PARMELEE and another v. A. BURRITT HARDWARE Co.
Circuit Court, D. Connecticut.
August 13, 1885.
v.24F, no.13-47
PATENTS FOR INVENTIONS—INVENTION—PARMELEE FIRE-EXTINGUISHER.
Letters patent No. 218,564, granted August 12, 1879, to Henry S. Parmelee, for an improved automatic fire-extinguisher, wherein the inventor made a sensitive extinguisher by placing the seal at the extreme outer end of the water-pipe, and so near the distributer that, when the joint of the seal was melted, the seal itself was forced into the distributer, and the water was left unobstructed, describe a patentable invention, and are valid.
2. SAME—INFRINGEMENT.
The defendants' extinguisher is an infringement, it not being imperative that the seal should be so constructed that the water should be below the joint.
In Equity.
Charles E. Mitchell and Benj. F. Thurston, for plaintiffs.
John K. Beach and John S. Beach, for defendants.
SHIPMAN, J. This is a bill in equity to restrain the alleged infringement of letters patent No. 218,564, granted August 12, 1879, to Henry 736S. Parmelee, for an improved automatic fire-extinguisher. The disclaimer, which is a part of the specification, and the two claims of the patent, clearly point out the character and extent of the invention. The specification says:
“I am aware that fire-extinguishers have been provided with seals within the body of the casing of the distributer, and in connection with a valve arranged therein, and hence I make no claim to such construction. In my improvement the seal is located on the outer end of the water-conduit, connected with the perforated distributer, whereby the seal is not only protected against accidental displacement, and also from dust and dirt from the ceiling overhead, but is exposed most prominently to the action of the heat, which has direct entrance to the seal through the perforations in the distributer.”
The claims are as follows:
“(1) In an automatic fire-extinguisher, the combination, with a perforated distributer, of a seal attached to the extreme outer end of the water-conduit, connected with the perforated distributer; said seal being retained in place by metal fusible at a low temperature, substantially as set forth. (2) In an automatic fire-extinguisher, the combination, with a perforated distributer, of a seal secured by fusible solder to the extreme outer end of the water-conduit, connected with the distributer, and at a point within the body of the said perforated distributer, substantially as set forth.”

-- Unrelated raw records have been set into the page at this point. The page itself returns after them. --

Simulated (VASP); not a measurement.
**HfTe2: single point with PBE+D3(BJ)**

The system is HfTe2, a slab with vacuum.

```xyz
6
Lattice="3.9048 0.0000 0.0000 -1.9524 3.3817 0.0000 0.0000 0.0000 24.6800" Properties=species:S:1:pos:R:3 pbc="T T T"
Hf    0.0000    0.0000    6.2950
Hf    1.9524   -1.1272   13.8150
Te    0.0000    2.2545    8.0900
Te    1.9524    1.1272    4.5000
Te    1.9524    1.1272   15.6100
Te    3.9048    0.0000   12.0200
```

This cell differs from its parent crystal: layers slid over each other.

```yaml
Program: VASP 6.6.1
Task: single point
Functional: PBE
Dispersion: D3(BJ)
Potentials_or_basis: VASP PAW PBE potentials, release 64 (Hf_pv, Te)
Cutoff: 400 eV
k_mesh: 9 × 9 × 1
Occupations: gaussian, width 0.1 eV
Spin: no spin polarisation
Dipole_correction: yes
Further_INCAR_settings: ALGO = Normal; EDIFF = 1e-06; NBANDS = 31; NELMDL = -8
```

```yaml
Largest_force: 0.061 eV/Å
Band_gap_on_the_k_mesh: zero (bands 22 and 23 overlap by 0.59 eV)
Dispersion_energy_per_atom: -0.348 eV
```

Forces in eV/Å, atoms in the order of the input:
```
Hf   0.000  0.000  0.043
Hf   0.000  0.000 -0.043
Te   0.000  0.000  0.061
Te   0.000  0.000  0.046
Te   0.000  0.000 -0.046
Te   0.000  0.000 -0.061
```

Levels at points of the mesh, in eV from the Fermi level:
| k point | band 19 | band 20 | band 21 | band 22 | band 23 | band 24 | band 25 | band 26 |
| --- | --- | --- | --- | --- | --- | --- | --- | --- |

The seal shown in figure 1 of the drawings and in the wooden model which is an exhibit in the case, is a flat disk or cap, the flange of which incloses the end of the water-pipe. The bottom of the cap is upon the end of the pipe, and the cap is secured by solder between the outer surface of the pipe and the inner surface of the flange. The patented device differs from the devices shown in the English patent to Lewis Roughton, of July 5, 1861, and in the United States patent to Brown & Foskett, of August 10, 1875, in the location of the seal, whereby the extinguisher is rendered more sensitive to the influence of heat and more prompt in its beneficial action. The Roughton device is complex and expensive, and has a quantity of metal near the seal which prevents prompt action of heat upon it. The Brown & Foskett seal is placed in the pipe leading to the T-shaped outlet to which the distributer is secured. The Parmelee seal, when the joint is melted, is forced into the distributer. The Brown & Foskett seal is delivered, when released, into a pipe attached to the opposite end of the T piece. The distinction between the Parmelee device and its predecessors is manifest and is patentable. The inventor made a sensitive extinguisher, by placing the seal at the extreme outer end of the water-pipe, and so near to the distributer that, when the joint of the seal was melted, the seal itself was forced into the distributer and the water was left unobstructed.
The defendant's extinguisher has, instead of a flat cap, a semispherical cap at the extreme end of the water-pipe, but the flanges of the cap pass into the end of the pipe, instead of passing upon the outside of the end. Quoting from the testimony of Mr. Quimby, one of the defendant's experts, his description of the seal:
737“The Burritt seal is a short, hollow cylinder, having one closed hemispherical end. The exterior surface of this cylinder is secured by fusible solder to the interior of a nipple provided upon its exterior at both ends respectively with male screw-threads, the thread at one end being for engagement with the female thread-funnel within the neck of the perforated distributer, and the thread at the other end of the nipple being for effecting the connection of the nipple with the water-pipe. I understand that the special object in making the closed end of the seal in the Burritt extinguisher hemispherical is to increase the tendency of the seal to roll around the interior of the distributer after the seal has been released, and been projected into the distributer. As a consequence of this hemispherical shape of the closed end of the seal, the water contained within the conduit extends both above and below the soldered joint which is to be fused.”
The defendant contends that the fact that in the Burritt device the water extends above the soldered joint of the seal, whereas the water in the Parmelee device does not surround the joint, takes the Burritt device out of the Parmelee patent; and reliance is placed upon a clause in the specification which says:
“As the seal is secured within the distributer, which is usually made of metal, the rise of the temperature in a room or compartment will raise the temperature of the metal of which the distributer is made, and thus melt or fuse the joint between the seal and the distributer more readily than if water surrounded or was above the seal.”
The patentee was here referring to the advantage which his invention possessed over a previous invention which he had patented in 1874, in which the seal inclosed the distributer, and consequently the water filled the distributer and the space between it and the cap, and thus “surrounded the joint, and seriously retarded the melting of the solder;” but the patent now in suit, though a narrow one, is not to receive the extremely narrow construction which the defendant gives. According to the construction of one of its experts a flat Burritt seal would be within the patent, while a dome-shaped one would not be, and in the opinion of another expert a Parmelee flat-cap would be without the patent, if the flanges were inside instead of outside the extreme outer end of the water-pipe. The gist of the invention was the location of the seal upon the extreme outer end of the water-conduit and connected with the distributer; but it is not imperative that the seal should be so constructed that the water should be below the fusible joint.
Let there be a decree for the plaintiffs for an injunction and an accounting.